Moreover, JSA has acted as the sole and lead Indian counsel to Peabody, acting through its newly incorporated special purpose vehicles Peabody MNG and Peabody SMC, on securing an unconditional approval from the CCI in relation to the acquisition of a portion of the assets and business of Anglo and its subsidiaries’ steel-making coal portfolio in Australia. The proposed transaction was valued at approximately US$3.775 billion. Competition head partner Nisha Kaur Uberoi, and partner Pranav Satyam, supported by partners Vishnu Sudarsan and Kartikeya GS, led the firm’s team in the transaction, while Jones Day acted as international counsel.

Latham & Watkins has advised Warburg Pincus on its joint agreement with SK D&D and its subsidiary asset management arm D&D Investment to invest in the senior housing market in South Korea. This partnership will focus on acquiring and developing senior housing for the senior population in the Greater Seoul Area. The venture marks Warburg Pincus’ first investment in the living sector in South Korea, and includes three strategically located assets in Seoul’s most amenitized districts. SK D&D is one of South Korea’s largest multifamily operators and developers. Hong Kong corporate partner Richard Watkins, supported by Bay Area partner Christopher Frey, led the firm’s team in the transaction.

Latham & Watkins has also advised leading global private aviation group VistaJet on a definitive agreement for an equity investment of US$600 million from a consortium of investors led by RRJ Capital, a leading Asian investment firm. Partners Sanjev Warna-kula-suriya (London), Hector Sants (London), Keith Halverstam (New York), Andrew Baker (New York) and Eyad Latif (Dubai) led the firm’s cross-border team in the transaction.

Rajah & Tann Singapore has advised Shanghai Jinjiang Amusement Park on its collaboration with Warner Bros. Entertainment to construct, fit out and operate the “Warner Bros. Studio Tour Shanghai – The Making of Harry Potter” at the Jinjiang Action Park in Shanghai, China. Set to open in 2027, it is expected to become the largest Harry Potter studio tour in the world. Corporate commercial partner Linda Qiao and TMT partners Benjamin Cheong and Glen Chiang led the firm’s team in the transaction.
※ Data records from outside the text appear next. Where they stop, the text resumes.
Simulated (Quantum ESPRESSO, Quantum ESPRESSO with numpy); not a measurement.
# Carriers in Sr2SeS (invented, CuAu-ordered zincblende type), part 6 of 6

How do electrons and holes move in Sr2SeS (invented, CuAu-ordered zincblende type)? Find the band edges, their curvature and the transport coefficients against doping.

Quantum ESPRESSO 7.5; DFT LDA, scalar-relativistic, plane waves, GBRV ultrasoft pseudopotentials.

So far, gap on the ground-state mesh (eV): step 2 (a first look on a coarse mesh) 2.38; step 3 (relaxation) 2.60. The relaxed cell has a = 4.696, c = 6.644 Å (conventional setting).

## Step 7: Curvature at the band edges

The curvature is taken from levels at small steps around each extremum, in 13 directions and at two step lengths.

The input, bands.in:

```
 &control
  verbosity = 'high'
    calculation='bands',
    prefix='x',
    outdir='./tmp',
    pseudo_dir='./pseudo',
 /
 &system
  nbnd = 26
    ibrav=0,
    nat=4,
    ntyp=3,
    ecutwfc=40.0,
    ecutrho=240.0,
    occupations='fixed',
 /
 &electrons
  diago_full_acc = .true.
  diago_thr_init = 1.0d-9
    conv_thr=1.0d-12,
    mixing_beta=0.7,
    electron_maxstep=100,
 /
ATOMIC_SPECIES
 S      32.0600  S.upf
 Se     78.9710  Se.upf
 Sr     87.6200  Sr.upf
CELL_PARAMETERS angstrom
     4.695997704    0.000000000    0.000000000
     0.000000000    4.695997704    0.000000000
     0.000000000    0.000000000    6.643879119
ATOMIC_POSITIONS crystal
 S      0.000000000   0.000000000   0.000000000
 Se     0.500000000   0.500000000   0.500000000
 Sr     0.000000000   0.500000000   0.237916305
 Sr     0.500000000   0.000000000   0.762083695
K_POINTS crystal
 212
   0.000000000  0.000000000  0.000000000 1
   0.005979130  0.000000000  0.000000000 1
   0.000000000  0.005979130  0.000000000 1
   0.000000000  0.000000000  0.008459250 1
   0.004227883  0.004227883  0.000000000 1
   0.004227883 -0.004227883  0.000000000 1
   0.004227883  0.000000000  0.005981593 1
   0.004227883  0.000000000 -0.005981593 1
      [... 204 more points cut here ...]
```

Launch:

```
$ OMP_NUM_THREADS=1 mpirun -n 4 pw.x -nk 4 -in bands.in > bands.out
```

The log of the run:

Shardul Amarchand Mangaldas & Co has advised Mr Sumit Binani, the resolution professional in the corporate insolvency resolution process (CIRP) of KSK Mahanadi Power (KMP) and the monitoring agent during the implementation of the resolution plan submitted by JSW Energy. KMP had total claims of approximately Rs394 billion (US$4.55b), out of which approximately Rs349 billion (US$4b) was admitted. Ten applicants submitted resolution plans. JSW Energy’s resolution plan was approved by members of KMP’s committee of creditors holding 100 percent voting share. A challenge process mechanism was undertaken to improve manifold the expected recovery to creditors, potentially yielding recovery of even portions of interest charged by lenders during the CIRP period. Although KMP’s CIRP was riddled with several complexities and peculiarities, it became one of the first such CIRPs where the National Company Law Tribunal allowed interim distribution of surplus cash to the creditors, in line with the distribution waterfall under Section 53 of the Insolvency and Bankruptcy Code 2016. Carried out within 48 hours from receipt of necessary approvals, the successful implementation of JSW’s resolution plan led to the recovery of more than 100 percent of the admitted debt. The transaction is the largest acquisition of a thermal power asset under the IBC process in India. With this transaction, JSW Energy added 1,800 MW of operational capacity, and another brownfield expansion of balance 1,800 MW, surpassing significant milestone of 10 GW operational capacity. This marked a strategic acquisition for JSW Energy, as KMP supplies power to three major states in India, namely Uttar Pradesh, Chhattisgarh and Tamil Nadu. Partner Anoop Rawat, supported by partners Vaijayant Paliwal and Rohan Jain, led the firm’s team in the matter. The Committee of Creditors of KMP was advised by Cyril Amarchand Mangaldas, while JSW Energy was advised by AZB & Partners.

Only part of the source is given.